The meaning of his work may often appear quite evident, but after more analysis, one frequently suspects that he is just as interested in telling us about the people of the nineteenth century, as he is in giving us a good story. After reading both his account of Maiden Rock and his reflections on his dinner talk at the celebration of John Greenleaf Whittier's birthday party, one is faced with a number of questions. Did Mark Twain take the legends of the Lover's Leaps seriously? Was he familiar with Snelling's works? Did he think that the legends were a product of the Romanticism of the nineteenth century? Even though he was quite young when his brother Orion wrote the story of Hannibal's Lover's Leap, was he influenced by that account?

The Winona Legend

There are Lovers' Leaps at Winona, Minnesota, LaGrange, Missouri, Hannibal Missouri, and at Oyeka Rock (location unknown). The most famous legend along the Mississippi River is that of Winona and this legend has almost as many versions as there are narrators. G. Hubert Smith in his article "The Winona Legend" which investigated its authenticity, stated that this was one of the best known legends of a Lover's Leap. (11) The Winona story, which is typical of Lover's Leap legends, concerns a girl, We-no-nah, who wished to marry a hunter of the tribe; but her mother and father, and mainly her father, wanted her to marry a famous warrior of the tribe. Since she could not change their minds about her choice of a husband, she climbed to Maiden Rock, and after singing her death song, leaped to her death. A statue in the park at Winona has this message engraved on it.

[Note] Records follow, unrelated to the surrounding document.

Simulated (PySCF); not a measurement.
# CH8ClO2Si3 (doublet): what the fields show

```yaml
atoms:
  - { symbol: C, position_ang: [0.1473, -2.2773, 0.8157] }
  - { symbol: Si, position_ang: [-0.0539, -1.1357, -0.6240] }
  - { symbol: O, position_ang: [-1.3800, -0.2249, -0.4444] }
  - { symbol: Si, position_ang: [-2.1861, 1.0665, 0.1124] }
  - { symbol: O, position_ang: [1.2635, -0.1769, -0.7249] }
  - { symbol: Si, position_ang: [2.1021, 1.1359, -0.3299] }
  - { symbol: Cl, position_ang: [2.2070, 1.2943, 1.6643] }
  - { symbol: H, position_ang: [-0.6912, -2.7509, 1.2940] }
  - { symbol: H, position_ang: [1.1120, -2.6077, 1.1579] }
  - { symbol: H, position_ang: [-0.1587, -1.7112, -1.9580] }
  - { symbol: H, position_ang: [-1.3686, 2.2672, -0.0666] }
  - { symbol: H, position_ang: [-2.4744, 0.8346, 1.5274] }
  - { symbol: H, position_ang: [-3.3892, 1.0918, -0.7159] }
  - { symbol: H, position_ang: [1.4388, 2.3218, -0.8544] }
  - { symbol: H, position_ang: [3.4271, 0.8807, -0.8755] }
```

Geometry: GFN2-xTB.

THE STATUARY GROUPING OF WE-NO-NAH
AND ITS TURTLES AND PELICANS WAS ERECTED
IN CENTRAL PARK ON AUGUST 26, 1902, AND
INCORPORATED IN LEVEE PLAZA IN 1977.

WE-NO-NAH MEANING FIRST BORN DAUGHTER
IN THE DAKOTA LANGUAGE IS THE NAMESAKE
FOR OUR CITY AND COUNTY. LEGEND TELLS OF
HER LOVE FOR A SIMPLE HUNTER INSTEAD OF
THE WARRIOR CHOSEN BY HER FATHER,
CHIEF WAPASHAW. RATHER THAN MARRY
A MAN SHE DIDN'T LOVE, WE-NO-NAH CLIMBED
TO THE TOP OF A BLUFF OVERLOOKING THE
RIVER, PROCLAIMED HER TRUE LOVE AND
JUMPED TO HER DEATH.

Historians, such as G. Hubert Smith, think that if the leap of Winona is historical; it probably took place before 1800. It is interesting that Smith does not refer to Skinner's work, which places the Winona Legend in 1700. (12) It is also noteworthy that Smith does not refer to Mark Twain's account of that legend in his "Life on the Mississippi." Mary H. Eastman also places the leap around 1700, but Smith believed that there was not much evidence for her suggestion, even though he considered her research on the legend to be excellent.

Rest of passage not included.